Barry: Do the various cultures affect your corporate business style?
Simon: In core fundamentals, I don’t think so, given that we have a very clear and open style to the way operate. We emphasise standards and methods that everyone can easily get behind. Of course we do adapt systems and approaches if necessary, but overall we are fairly consistent in our styles and values.
Barry: When you approach a country, do you do it on your own or with local partners?
Simon: Always with a local partner, though that partner could be part of UBM. We work very closely with our local partners to appropriately adapt our global brands and approach. We value the partnerships which allow us to gain a better understanding of the culture and the local business community.
Barry: If you do it on your own, how do you make the cultural adjustment?
Simon: By listening, learning and respecting.
Barry: If you conduct business with local partners, what are some of the pitfalls you have faced in the past and how have you overcome these?
Simon: Usually, the most common problems come from poor communication. Most often the issues are caused by a misunderstanding of cultural or regional reference points. In these cases, both teams believe their message is understood, when in truth they are not on the same page. We try to overcome this by being aware of the potential for problems, since they are frequently the same from region to region, and reacting quickly, positively, and constructively, seeking to understand each other’s perspectives.
Barry: There has always been a strong link between trade magazines and exhibitions. As the print world is becoming electronic how will this affect the relationship between magazines and exhibitions in the future?
Simon: I believe that the magazine as a business model, and a product, will disappear in B2B. I believe the future will see an integrated approach to the buying and selling aspects of a trade fair, and the content aspects from a magazine. In reality this content and conversation will be on a new online platform where communities will interact and learn.
Barry: UBM has made a strong statement on being a sustainable company. How has this been accepted by your stakeholders (facilities, exhibitors, partners, contractors and sponsors, employees)?
Simon: In an incredibly positive manner. Many of our partners were already pursuing their own sustainable goals before we asked them, and those that were not, have shown tremendous support in embracing our commitment. Within our own organisation, I am exceedingly proud of all of the work the teams have already accomplished. We have five ISO 20121 certified events, as well as one certified office with another going through the process. We have won awards for our sustainable commitment, and we have a remarkable grassroots effort within the business, constantly coming up with new sustainable initiatives. I am really proud of how everyone has taken the cause to heart, and how we can hopefully make a positive difference across the industry.
Barry: What resistance have you encountered and what have you done (or are doing) to overcome it?
Simon: The very limited resistance we have encountered has been in markets where our partners cannot perhaps see the importance of the approach. However, these are very few and far between, and we have been able to bring them along with both sides being conscientious and working together.

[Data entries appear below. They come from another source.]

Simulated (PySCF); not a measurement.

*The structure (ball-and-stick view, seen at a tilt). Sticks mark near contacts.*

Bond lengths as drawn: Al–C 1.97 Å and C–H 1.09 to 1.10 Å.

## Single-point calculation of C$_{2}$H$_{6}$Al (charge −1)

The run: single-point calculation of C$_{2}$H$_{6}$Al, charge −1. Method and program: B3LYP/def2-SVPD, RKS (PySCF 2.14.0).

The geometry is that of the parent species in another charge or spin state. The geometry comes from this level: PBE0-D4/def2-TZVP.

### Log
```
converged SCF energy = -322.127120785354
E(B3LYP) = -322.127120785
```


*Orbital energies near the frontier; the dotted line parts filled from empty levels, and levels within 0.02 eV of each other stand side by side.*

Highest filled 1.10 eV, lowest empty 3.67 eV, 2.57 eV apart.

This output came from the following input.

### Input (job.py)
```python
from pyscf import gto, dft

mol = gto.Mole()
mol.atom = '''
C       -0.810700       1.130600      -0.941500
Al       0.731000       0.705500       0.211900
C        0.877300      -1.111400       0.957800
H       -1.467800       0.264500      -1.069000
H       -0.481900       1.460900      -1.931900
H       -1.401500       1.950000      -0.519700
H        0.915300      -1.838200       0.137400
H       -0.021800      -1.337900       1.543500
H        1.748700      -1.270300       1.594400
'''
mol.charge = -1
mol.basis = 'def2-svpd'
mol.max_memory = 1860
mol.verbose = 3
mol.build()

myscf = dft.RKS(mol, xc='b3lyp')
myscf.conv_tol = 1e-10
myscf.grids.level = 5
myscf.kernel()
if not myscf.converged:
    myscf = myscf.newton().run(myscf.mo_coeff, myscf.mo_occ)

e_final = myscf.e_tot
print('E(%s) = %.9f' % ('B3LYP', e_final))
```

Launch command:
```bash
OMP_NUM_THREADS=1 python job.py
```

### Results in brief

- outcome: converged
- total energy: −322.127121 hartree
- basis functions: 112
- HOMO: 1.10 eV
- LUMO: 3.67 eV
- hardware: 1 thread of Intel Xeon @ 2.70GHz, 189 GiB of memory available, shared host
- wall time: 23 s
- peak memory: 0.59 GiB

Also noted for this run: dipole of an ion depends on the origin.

Barry: Can you be sustainable and profitable at the same time?
Simon: Absolutely! Let me give you an example from outside our industry. Last week we had a presentation from Marks and Spencer – the UK retailer – on their approach to sustainability called Plan A (as there is no Plan B for them or the planet). They shared some amazing approaches with us at all levels in their business, but one thing that stood out was that they estimated that what they had achieved in being more sustainable had added at least £150 million to their profit. This amounted to around 20% of the company’s declared annual profit, so a very significant achievement.
Barry: One issue that exhibitors have expressed is the extra cost of green exhibit tools such as displays. How do you respond to this concern?
Simon: We are working closely with our exhibitors and our partners to offer tools and solutions that are not more costly. We are also working on products that will ensure increased value, in the long term, for our exhibitors. For example, one of the solutions we encourage includes a re-usable or modular approach, to building stands which of course can save on costs. Going back to the first question you asked, about business fundamentals, it’s about delivering the best product for the customer’s needs.
Barry: On your website is a quote from the Bruntland Report that reads, “Development that meets the needs of the present without compromising the ability of future generations to meet their own needs….” Why did this quote resonate for UBM Live?
Simon: The Bruntland Report quote reflects the reality of where we are in our world. Not just the physical world but the interpersonal world as well. Our business is based on helping companies do business. All across our brands there are companies meeting, learning, trading, innovating and collaborating to make the world a better and brighter place. The Bruntland Report summarises exactly what we are trying to achieve in the present and future.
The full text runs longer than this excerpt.